Sunday, January 02, 2011

What Does It Take to Make a Family?

Each year, I get to celebrate being married to my favorite person in the entire world twice -- once on our wedding anniversary and once on our sealing anniversary. We were sealed on December 30, 2004 in the Oakland Temple, one year, one month and two days after we were married. Every December 30, we make a trip to the temple, either to do an endowment session, sealings or both. It's always a special thing to be in the temple together on the day we began our eternal family. Both our wedding day and our sealing day were filled with sweet, wonderful moments and I often reflect on the significance of those days in my and Josh's lives.
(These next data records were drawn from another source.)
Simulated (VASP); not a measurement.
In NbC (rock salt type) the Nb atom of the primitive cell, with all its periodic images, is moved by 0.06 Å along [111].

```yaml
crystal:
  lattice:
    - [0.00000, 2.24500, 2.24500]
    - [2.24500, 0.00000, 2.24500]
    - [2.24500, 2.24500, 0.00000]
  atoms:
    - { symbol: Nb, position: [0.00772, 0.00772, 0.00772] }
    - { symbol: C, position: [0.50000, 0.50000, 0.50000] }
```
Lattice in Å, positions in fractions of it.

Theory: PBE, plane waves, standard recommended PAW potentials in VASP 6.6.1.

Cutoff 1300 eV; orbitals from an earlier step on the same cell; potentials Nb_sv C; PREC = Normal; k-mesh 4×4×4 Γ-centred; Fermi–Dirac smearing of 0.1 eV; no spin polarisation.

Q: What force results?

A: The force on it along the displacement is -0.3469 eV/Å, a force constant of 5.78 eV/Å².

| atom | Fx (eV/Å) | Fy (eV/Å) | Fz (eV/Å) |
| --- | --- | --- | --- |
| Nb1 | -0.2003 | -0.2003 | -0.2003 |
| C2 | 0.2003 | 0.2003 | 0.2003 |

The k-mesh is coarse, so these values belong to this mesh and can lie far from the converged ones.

This week, I've also been thinking a lot about the significance of those days to this guy:


Alek's father left me when Alek was 5 and a half months old. Consequently, he left Alek. Of course, I've never talked about it in that way to Alek. Alek's dad loves him and tries hard to be involved in his life. They have a good relationship. Alek enjoys talking to him on the phone and going to visit him. It's always been important to me to nurture Alek's relationship with his dad, even though his dad does so many things I disagree with. Because kids should be able to love their parents. I never wanted him to feel abandoned by his father. I always have tried to shield him from the heartache of divorce as much as possible. During those years between the end of my first marriage and the beginning of my eternal marriage, I feel like I was a pretty good mom. Alek thrived and was happy. I longed to provide him with a different type of home and family, one where there was a father and a priesthood holder and where he would grow up with the example of a healthy, happy marriage and could have siblings. But in the meantime, I felt like I was doing okay. Additionally, I had the support of both my family and Jared's family. Alek had excellent role models in his grandfathers and his uncles. And I felt that Heavenly Father made up for a lot of what was lacking. We were blessed.

And then along came Josh and a whirlwind courtship and a new man in Alek's life.

When Josh and I got married, we told Alek he could call Josh anything he wanted, as long as it was nice. I think we'd been married three days when Alek first started calling Josh "Dad" (much to Jared's chagrin). This was the first indication of how much Alek felt he had been missing out on. As time went on, Alek began to love Spiderman and sports and drawing -- all of Josh's greatest interests. There was a fairly long period of time when every single time Alek would play a make-believe game, he would take the name Josh for whatever character he was playing. And then several months ago, it happened. Josh and I were arguing and Alek started to cry. "I don't want you to get divorced. I don't want to not have a dad again."

Of course, Alek has always had a dad and always will. And as I said, his bio-dad has always made efforts to be involved, to demonstrate his love and concern. But Alek's comments confirmed what I always have known to be true, but have tried not to overemphasize for the sake of Alek's feelings -- that it's not enough. It's hard to say that in this day and age. I feel guilty saying it. I know there are so many good people out there who are raising their children separately and they love and adore their children and they're doing the absolute best that they can. And divorce sometimes is a better option for a family than a couple staying together. It was in my and Jared's case, mostly because Jared had completely given up. But I am so glad I got the chance to start again and to give Alek what I had -- parents who are married, who love each other, who love you and who are there every single day. Although there are many out there who will not have that and many of those individuals will still turn out okay (or awesome, like in the case of my mom), Alek's life, his behavior, his reactions make it clear to me what has been revealed to be true: A whole, intact family with married parents -- a mom and a dad -- is the best thing for kids. And it's what we all want, deep down. We must all know that it's true, deep down, even though it's not PC to say it.

The funny thing is, Alek and Josh have a difficult, tumultuous relationship. They are often frustrated with each other. They're not very much alike at all, despite Alek's desire to love everything Josh loves. (Although, I've been told by Josh that they get along much better when I am not around. And I am pretty sure I know the reasons for that.) But even with all the struggles they experience because of each other, Alek recognizes that Josh is his real dad. And he never, ever wants that to change.

On November 28, 2003, Josh, Alek and I became the Barker Family. And on December 30, 2004, we made it eternal. And although Alek does not legally share our name and is not sealed to me and Josh, I truly believe he is a part of our family, here and through all eternity.

A mom and dad who love each other, who love God and who live up to their covenants the best they can -- that's what it takes to make a family, one that lasts forever.